Workplace conflict costs around $359 billion annually, and it can interrupt operations and lead to employee morale issues. Disputes can also affect an organization’s profitability.
Human resource management and business leadership are vital roles that help prevent workplace conflict from happening. These individuals oversee the implementation of policies and procedures designed to resolve disputes.
If you’re planning on becoming a leader in your company, you’ll most likely be responsible for preventing conflict. According to a study conducted by the AMA, 24% of managers spend a significant amount of time resolving disagreements. Here are some tips for dealing with conflict you encounter in the workplace.
Promote Open Communication
To prevent conflict from happening, establish an environment that’s conducive to open communication. One of the most effective ways to do this is by implementing a policy that encourages employees to approach management directly if they have concerns.
This can be done through active listening, team building, and asking questions. This environment will help employees reach out whenever they have concerns, which can help prevent disputes from escalating.
Assess the Situation’s Seriousness
Before you can start addressing the issue, you must understand the root cause of the problem. This can be caused by miscommunication, employee competition, or mismatched personalities. Your company should have procedures and policies if a severe case requires an EEOC investigation.
Regardless of the reason for the conflict, it’s crucial to identify the root cause of the issue and come up with a solution that will prevent it from happening in the future.
Encourage Employees to Find Solutions
Sometimes, letting employees resolve their disagreements independently is a good idea. This is because you don’t want to feel like you’re micromanaging everyone in the office.

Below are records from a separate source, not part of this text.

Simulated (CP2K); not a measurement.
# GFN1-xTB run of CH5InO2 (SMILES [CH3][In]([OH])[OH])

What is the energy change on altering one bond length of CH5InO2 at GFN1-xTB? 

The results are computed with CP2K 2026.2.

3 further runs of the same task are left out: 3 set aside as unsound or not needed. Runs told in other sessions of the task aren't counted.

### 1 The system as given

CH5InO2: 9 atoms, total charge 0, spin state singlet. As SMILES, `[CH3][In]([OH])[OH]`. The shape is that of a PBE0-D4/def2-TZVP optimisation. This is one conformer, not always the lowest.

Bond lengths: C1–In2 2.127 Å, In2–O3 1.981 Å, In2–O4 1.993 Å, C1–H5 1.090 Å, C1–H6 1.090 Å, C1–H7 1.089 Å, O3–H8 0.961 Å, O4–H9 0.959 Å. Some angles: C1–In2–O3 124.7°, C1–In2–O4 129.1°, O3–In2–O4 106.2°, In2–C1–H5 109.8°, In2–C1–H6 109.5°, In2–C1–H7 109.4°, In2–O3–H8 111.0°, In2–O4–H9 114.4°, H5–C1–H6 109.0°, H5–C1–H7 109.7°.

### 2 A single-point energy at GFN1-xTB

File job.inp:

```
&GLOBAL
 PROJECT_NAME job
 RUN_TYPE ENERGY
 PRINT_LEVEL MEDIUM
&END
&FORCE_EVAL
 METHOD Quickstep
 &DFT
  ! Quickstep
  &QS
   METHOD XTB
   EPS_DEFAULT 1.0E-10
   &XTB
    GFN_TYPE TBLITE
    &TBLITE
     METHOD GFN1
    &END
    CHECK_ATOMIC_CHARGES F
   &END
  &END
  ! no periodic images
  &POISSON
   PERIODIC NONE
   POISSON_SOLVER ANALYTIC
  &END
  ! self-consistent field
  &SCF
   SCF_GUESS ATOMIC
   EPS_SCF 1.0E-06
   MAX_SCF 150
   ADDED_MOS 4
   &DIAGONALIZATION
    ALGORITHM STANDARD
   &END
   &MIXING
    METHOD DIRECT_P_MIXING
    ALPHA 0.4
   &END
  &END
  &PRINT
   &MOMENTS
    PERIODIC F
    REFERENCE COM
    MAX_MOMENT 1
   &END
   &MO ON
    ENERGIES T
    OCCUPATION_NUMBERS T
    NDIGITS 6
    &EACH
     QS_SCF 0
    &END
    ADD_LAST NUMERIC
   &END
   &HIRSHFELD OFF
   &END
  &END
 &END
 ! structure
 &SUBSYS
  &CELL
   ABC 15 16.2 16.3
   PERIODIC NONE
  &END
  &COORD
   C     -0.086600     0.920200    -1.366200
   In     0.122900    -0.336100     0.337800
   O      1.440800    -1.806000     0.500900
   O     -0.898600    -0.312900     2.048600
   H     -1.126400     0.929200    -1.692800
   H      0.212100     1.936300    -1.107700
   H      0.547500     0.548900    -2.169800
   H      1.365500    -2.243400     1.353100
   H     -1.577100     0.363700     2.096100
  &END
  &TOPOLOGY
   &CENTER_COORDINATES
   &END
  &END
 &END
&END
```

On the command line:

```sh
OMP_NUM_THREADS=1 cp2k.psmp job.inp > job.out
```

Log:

However, if you notice that some of your employees are engaging in political banter or friendly disagreements, you must look at the situation. If the disputes don’t escalate, these situations can be great opportunities for the employees and you to find a solution. Unfortunately, sometimes, stepping in too early can lead to an escalation. If you believe the situation is worsening, it’s time to take action.
Intervene When Needed
Although disagreements can happen in the workplace, it’s your job to decide whether or not you should take action.
Here are some situations where taking action is necessary. These include: If the banter turns aggressive or explicit, escalating it to bullying, or if there are allegations of harassment or discrimination. If the exchange is threatening or insulting, it could affect team morale or disrupt the work environment.
You should also consider any complaints your staff members bring to your attention. Even if the situation is not severe, ensure everyone is heard.
Everyone involved should be allowed to present their issue without interruption. You must remain neutral and actively listen to everyone to help employees understand the other’s perspective.
Once they feel they are being heard and acknowledged, they’ll be more likely to find a peaceful solution. You can also keep the other employees informed about the situation as you work to resolve it.
When dealing with disagreements in the workplace, you should keep track of all disciplinary meetings, conversations, and other employee-related activities. This will allow you to monitor the behavior of the individuals and identify those who may be damaging your company’s reputation. You should also record incidents in case one of the employees tries to sue you.
Find an Acceptable Solutions
As a leader, you should help employees find a fair solution to their issues. When disagreements do occur, be sure to address the problems immediately. However, don’t rush to resolve them, as this can lead to a negative outcome.
Coordinate an open discussion between the involved parties to establish a clear understanding of the conflict.
After the employees have discussed their issues, they’ll likely realize they have the same goal. This will help you work toward a solution that’s both acceptable and feasible.
Gather several ideas for a solution to the problem, and discuss all possible options positively. Although you’ll likely have to discuss the pros and cons, it’s also essential to find win-win scenarios that both parties can agree on.
After you have identified the possible solutions, the employees should be allowed to devise a plan they can agree on. If they can’t find an acceptable solution, suggest another option.
After settling, it’s essential to follow up with the workers to ensure the issues are resolved. Doing so will allow you to implement the necessary changes.